I then think of the mothers that I have been knit so close to, that many would never have guessed on the day I was born. I am forever knit to a beautiful woman in Guatemala. I may never meet her, I may never see her face to face, but I love her. How could I not love her? I love what came from her, what was created within her. In my daughter Isabel, in so many ways I see this invisible red thread tied so tight between me and her birthmother. We may never know each other, but we work together in the way God planned. The day Isabel was handed to me there were so many things a part of her, that I did not give her. Her amazing smile with a little dimple, her compassionate heart, her gifts for art and so much more. I am so blessed to get to help her grow with the gifts that were given to her when she was created, but a part of them will always be her birthmother's. A part of her always will be hers. And that does not mean I don't love her completely...I ABSOLUTELY do. But I don't see how I could possibly say that I love her, and not love the person who brought her into the world?  :) This woman has a love that I would like to believe I would have … She has a faith I would like to believe I would have... and I have learned so much from her “yes”... though she may never know. I pray God has given her some peace in her heart. I pray that when she sees an 8 year old girl and wonders how the little girl she brought into the world is, that she knows somehow that that little girl, that she placed in the hands of a lawyer trusting she would find a family to love her is happy, healthy and loved so very much. I am also forever knit to the woman who selflessly brought Isabel to her family for almost a year, caring for her until we could bring her home. Offering love, offering to have her heart broken, all for the love of a child.

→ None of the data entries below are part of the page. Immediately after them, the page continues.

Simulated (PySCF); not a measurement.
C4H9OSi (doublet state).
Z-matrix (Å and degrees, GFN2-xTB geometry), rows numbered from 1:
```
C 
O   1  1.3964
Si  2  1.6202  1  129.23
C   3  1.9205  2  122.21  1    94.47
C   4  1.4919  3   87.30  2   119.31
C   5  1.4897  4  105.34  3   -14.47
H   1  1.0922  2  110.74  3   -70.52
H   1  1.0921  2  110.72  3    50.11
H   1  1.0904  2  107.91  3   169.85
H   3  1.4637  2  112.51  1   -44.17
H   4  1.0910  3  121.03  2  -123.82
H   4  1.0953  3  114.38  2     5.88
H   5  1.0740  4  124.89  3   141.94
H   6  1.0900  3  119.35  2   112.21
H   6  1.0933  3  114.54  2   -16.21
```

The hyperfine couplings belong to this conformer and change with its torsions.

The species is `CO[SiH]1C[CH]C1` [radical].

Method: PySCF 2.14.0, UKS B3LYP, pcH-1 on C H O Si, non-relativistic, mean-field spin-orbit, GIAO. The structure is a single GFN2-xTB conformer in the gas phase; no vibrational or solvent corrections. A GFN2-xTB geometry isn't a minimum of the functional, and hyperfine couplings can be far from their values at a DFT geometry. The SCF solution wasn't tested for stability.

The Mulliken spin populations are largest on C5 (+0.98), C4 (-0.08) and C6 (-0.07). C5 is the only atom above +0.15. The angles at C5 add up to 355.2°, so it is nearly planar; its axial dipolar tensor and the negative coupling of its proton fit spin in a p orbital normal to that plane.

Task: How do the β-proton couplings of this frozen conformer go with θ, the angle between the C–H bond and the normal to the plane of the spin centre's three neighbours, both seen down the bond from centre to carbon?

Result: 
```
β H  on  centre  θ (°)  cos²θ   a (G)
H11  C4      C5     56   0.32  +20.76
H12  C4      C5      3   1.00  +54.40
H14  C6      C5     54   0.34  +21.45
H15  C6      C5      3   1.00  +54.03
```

And of course I think of the birthmother I am already knit to, though I do not know who it is yet... and the similar connection that is being formed...

I look at my beautiful children, and imagine what God has in store for all of them. He has blessed me so with each and every one of them, and I can only imagine the beautiful tapestry that will be weaved with each and every one of their lives.

God Bless all of you, as you all play such an important role in my life. And today especially, God bless all Mothers... and special prayers to our Mother in heaven. And I am so thankful He has chosen to make me a mom, and that He has blessed me with being tied to so many amazing mothers in my life, that I may learn from them and grow into the mother He intends me to be.